A true PTZ unit wasn’t required at time of construction as the camera being used on it is already a all in one PTZ HD camera, only a stable constant horizontal platform for the camera is required.

The original plan for the camera mount arm was to bend a 2 1/2 foot section of 3/4" conduit pipe (used for fire alarm cables running through etc) and spray paint the entire length, including the hanger black.

This jib utilized a mount already on hand with the shape that was desired. This was a former CRT television stand that would go on the wall, so it is quite strong.

To attach the camera mount bar to the end of the boom and give it the horizontal movement needed, a 2x10 metal joist hanger was chosen to attach the fulcrum of the camera mount to.  A 3' section of 1 5/8" pipe was cut to slide into the very end of the jib's outside 1 7/8 pipe. The 1 5/8" pipe extends about 8" out with a joist hanger riveted to it, the hanger itself extending out to give about 3" of clearance between the pipe and the end of the joist hanger. This is the point where the "L" shaped camera mount pipe comes through.

About midway in the 3" gap of the joist hanger a hole was drilled to allow a 1/4 high grade bolt to be connected through the joist hanger and the camera arm.  This design allowed the camera bar to move up and down, unimpeded from ground level up to approximately 50 degrees of pitch of the boom upwards. I used a couple of washers to center the "L" pipe in the middle of the joist hanger.  The 1/4 bolt used was about 3" long, so to keep it centered, a nut was used on either side of the joist hanger to keep it tight.

Horizontal Stability of Camera Platform

To control the horizontal level of the camera mount, a metal bar is attached at the booms fulcrum point in a manner that regardless of the booms up or down pitch, it always remained perfectly vertical in line with the tripod center mast.

This jib design uses gravity to naturally pull the camera arm down, so to counter act this force evenly as the boom is moved up and down, a cable is run from the top of the camera arm all the way down the jib to this vertical rod.  As the camera is boomed up or down, the cable keeps a constant even pull on the camera mount causing it to stay in the same degree of horizontal plane.

With this cable attached to the vertical bar of the camera mount at the top, as you boom up or down, the camera platform always stays horizontal (or whatever angle you decide you need during setup) automatically.  Essentially the cable allows the horizontal mount to counter act the boom's pitch, causing it to stay horizontal.

In this application the metal bar purchased was for scaffolding and upon visual inspection at purchase appeared that it would fit with some minor modifications.

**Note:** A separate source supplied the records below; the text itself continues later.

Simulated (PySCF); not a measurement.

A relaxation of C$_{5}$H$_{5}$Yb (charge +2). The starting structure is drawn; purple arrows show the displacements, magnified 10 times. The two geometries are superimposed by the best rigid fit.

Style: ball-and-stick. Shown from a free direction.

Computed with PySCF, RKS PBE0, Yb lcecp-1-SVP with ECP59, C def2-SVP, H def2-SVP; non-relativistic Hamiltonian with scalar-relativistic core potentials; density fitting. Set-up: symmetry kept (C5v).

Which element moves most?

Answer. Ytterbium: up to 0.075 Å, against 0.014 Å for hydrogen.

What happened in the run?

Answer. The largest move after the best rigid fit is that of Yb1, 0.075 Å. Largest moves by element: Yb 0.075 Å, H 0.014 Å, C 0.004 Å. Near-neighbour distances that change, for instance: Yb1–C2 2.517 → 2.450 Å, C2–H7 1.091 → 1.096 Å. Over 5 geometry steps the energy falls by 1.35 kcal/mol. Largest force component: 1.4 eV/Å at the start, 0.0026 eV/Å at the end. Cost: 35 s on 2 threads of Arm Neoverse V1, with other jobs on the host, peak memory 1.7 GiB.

The cable has a turnbuckle on it that can be adjusted to make the camera mount line up on the same horizontal plane as the jib.

Although this job doesn't utilize it, the arm could probably be modified to allow for manual movement of the cable, which would give easy tilt adjustment of the camera if desired.


This will NOT work with a camera tripod stand.  Don't even think about it.  The center point weight and momentum is tremendous.

An all steel PA stand was utilized from a parts bin.  What was used is discussed here, but you will need to do something that will handle the weight, momentum and movement of the boom.  You need something that is up to the task.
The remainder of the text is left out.